During her recovery she began to explore art – a childhood hobby which entertained her mind as her body struggled to return to normality. Quickly, she found that her art was a release from her daily struggle and she began to cement her own unique style, teaching herself through experimentation and personal study. Her work didn’t rise to prominence until after her death. In the 1970s her work began to gain public attention and became iconic amongst feminist circles who applaud her exploration of the female experience. Over the last few decades, her works have continued to gain widespread acclaim and appreciation.
Kahlo was considered to be a part of the Mecianidad movement. An arts movement which sought define an identity for Mexico. She is often referred to as a Surrealist.
In 1929 Kahlo wed communist muralist Diego Rivera. Their marriage was tumultuous and in 1939, following a series of affairs on both sides, they divorced, only to remarry again a year later. Their relationship was tempestuous and unpredictable throughout. Kahlo was known to suffer from periods of great depression. Due to injuries sustained in the bus accident, she found herself unable to bear children and suffered a series of devastating miscarriages.
Instead, Kahlo turned her attention to animals and kept a variety of exotic and domestic pets. Amongst them were her pet spider monkeys, gifted by her husband, which she kept in the garden of her home. She was known to refer to them as symbols of the children she was never able to bear.
Of her 143 self-portraits, 55 include Kahlo’s pets. It is as though she saw them as an extension of her own self and being. Spider monkeys are known to have long, spindly legs and arms that look almost disproportionate to their body. Their strange appearance may have reflected Kahlo’s own discomfort with her physical body. Having contracted polio at an early age, she had one leg that was thinner than the other. She used colourful, large skirts to cover the disfigurement.

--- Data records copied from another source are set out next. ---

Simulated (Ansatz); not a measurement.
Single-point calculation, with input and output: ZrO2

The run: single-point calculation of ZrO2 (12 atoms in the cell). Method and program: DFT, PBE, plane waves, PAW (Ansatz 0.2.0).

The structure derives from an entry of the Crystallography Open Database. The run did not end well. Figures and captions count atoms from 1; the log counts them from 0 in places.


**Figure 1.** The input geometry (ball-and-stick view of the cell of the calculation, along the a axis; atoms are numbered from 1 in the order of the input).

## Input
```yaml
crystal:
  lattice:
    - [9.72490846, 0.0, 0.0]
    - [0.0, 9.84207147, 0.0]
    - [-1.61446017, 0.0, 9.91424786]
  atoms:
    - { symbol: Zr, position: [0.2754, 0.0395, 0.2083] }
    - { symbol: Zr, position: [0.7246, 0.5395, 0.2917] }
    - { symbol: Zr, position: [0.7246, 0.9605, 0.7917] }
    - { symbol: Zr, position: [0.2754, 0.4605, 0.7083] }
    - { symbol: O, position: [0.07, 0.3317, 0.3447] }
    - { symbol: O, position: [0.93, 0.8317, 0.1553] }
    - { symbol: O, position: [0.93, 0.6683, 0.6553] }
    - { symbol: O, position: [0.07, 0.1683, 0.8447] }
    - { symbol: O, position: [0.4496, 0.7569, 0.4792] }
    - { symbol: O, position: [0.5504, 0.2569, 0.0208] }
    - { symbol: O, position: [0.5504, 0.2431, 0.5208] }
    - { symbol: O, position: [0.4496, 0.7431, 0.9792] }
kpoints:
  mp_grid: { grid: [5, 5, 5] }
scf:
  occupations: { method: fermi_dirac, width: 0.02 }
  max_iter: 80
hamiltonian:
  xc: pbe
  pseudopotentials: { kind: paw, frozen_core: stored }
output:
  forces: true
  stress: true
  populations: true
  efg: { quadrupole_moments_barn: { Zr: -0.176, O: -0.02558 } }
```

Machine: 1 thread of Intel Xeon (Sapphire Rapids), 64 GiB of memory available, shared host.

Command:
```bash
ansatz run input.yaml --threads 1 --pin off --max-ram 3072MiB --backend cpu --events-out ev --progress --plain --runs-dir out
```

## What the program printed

Kahlo doted on her pet monkeys. In her self-portraits, they are often shown sitting close to her, physically enfolding or grasping her in some way. They appear to be protective, friendly and gentle.
In many cultures, monkeys are used to symbolise lascivious, or primal behaviour. They are a mirror image of man, reminding him of his animal nature and close proximity to the natural world. Through monkeys, man sees his own connection to the animal kingdom with its uncontrollable, primal urges. In renaissance art, fettered monkeys were often used to symbolize men who are entrapped or bound by their desires.
In Kahlo’s paintings, monkeys do not appear in this way. They are more gentle, child-like and tender. Partially due to their wild natures, monkeys are often associated with fertility or lust in Mexican mythology. Kahlo’s trust and connection with her pets may have been in part due to her own feelings of inadequacy and frustration around her inability to carry to children. One of the reasons feminists celebrate Kahlo’s work is her unabashed claim to her own sexuality. She was not afraid to acknowledge her own sexual feelings or desires.
In Kahlo’s painting, the monkeys appear loyal. It feels as though Kahlo is connected with the creatures in some way. There is a bond there. Never the less, the monkeys also often appear by Kahlo’s shoulder or back, reflecting the image of a ‘monkey on your back’, a phrase commonly used to describe a problem or burden of some kind. With their association with animal nature, disfigured or primal humanity and lascivious primal urges, Kahlo may have felt at once supported by and burdened by her connection to her animal ancestors.